## Customizable tables in Stata 17, part 1: The new table command

Today, I’m going to begin a series of blog posts about customizable tables in Stata 17. We expanded the functionality of the **table** command. We also developed an entirely new system that allows you to collect results from any Stata command, create custom table layouts and styles, save and use those layouts and styles, and export your tables to most popular document formats. We even added a new manual to show you how to use this powerful and flexible system.

I want to show you a few examples before I show you how to create your own customizable tables. I’ll show you how to re-create these examples in future posts.

__The classic table 1__

The first example is a classic “table 1”. Most reports and papers begin with a table of descriptive statistics for the sample that is often subdivided by a categorical variable. The table below reports means and standard deviations for continuous variables and shows frequencies and percentages for categorical variables. These statistics are displayed for each category of hypertension and the entire sample.

__Table of statistical test results__

Sometimes, we wish to report a formal hypothesis test for a group of variables. The table below reports the means for a group of continuous variables for participants without hypertension, with hypertension, the difference between the means, and the *p*-value for a *t* test.

__Table for multiple regression models__

We may also wish to create a table to compare the results of several regression models. The table below displays the odds ratios and standard errors for the covariates of three logistic regression models along with the AIC and BIC for each model.

__Table for a single regression model__

We may also wish to display the results of our final regression model. The table below displays the odds ratio, standard error, *z* score, *p*-value, and 95% confidence interval for each covariate in our final model.

You may prefer a different layout for your tables, and that is the point of this series of blog posts. My goal is to show you how to create your own customized tables and import them into your documents.

__The data__

Let’s begin by typing **webuse nhanes2l** to open a dataset that contains data from the National Health and Nutrition Examination Survey (NHANES), and let’s **describe** some of the variables we’ll be using.
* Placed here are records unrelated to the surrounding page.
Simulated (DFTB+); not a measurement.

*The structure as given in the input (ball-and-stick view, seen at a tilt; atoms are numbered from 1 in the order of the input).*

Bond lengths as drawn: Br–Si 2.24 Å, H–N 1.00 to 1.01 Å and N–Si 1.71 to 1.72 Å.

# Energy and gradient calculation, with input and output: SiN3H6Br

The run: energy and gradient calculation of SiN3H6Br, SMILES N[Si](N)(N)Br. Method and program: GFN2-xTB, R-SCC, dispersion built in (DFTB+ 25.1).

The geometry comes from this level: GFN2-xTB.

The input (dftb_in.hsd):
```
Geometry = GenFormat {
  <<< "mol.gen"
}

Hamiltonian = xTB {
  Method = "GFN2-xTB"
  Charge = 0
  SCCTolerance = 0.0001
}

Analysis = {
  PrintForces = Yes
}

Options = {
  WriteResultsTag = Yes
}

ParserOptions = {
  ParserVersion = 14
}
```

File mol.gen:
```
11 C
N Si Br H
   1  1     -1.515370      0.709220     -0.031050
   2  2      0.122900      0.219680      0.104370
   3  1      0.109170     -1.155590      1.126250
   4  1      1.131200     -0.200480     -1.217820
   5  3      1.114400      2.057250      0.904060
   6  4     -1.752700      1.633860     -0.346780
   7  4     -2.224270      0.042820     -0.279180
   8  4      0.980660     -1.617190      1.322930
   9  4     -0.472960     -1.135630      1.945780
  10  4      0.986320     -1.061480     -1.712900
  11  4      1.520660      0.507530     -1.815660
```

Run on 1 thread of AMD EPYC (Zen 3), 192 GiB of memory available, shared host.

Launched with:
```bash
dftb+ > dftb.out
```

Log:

. webuse nhanes2l (Second National Health and Nutrition Examination Survey) . describe age sex race height weight bmi highbp > bpsystol bpdiast tcresult tgresult hdresult Variable Storage Display Value name type format label Variable label ------------------------------------------------------------------------------------------------------------------------ age byte %9.0g Age (years) sex byte %9.0g sex Sex race byte %9.0g race Race height float %9.0g Height (cm) weight float %9.0g Weight (kg) bmi float %9.0g Body mass index (BMI) highbp byte %8.0g * High blood pressure bpsystol int %9.0g Systolic blood pressure bpdiast int %9.0g Diastolic blood pressure tcresult int %9.0g Serum cholesterol (mg/dL) tgresult int %9.0g Serum triglycerides (mg/dL) hdresult int %9.0g High density lipids (mg/dL)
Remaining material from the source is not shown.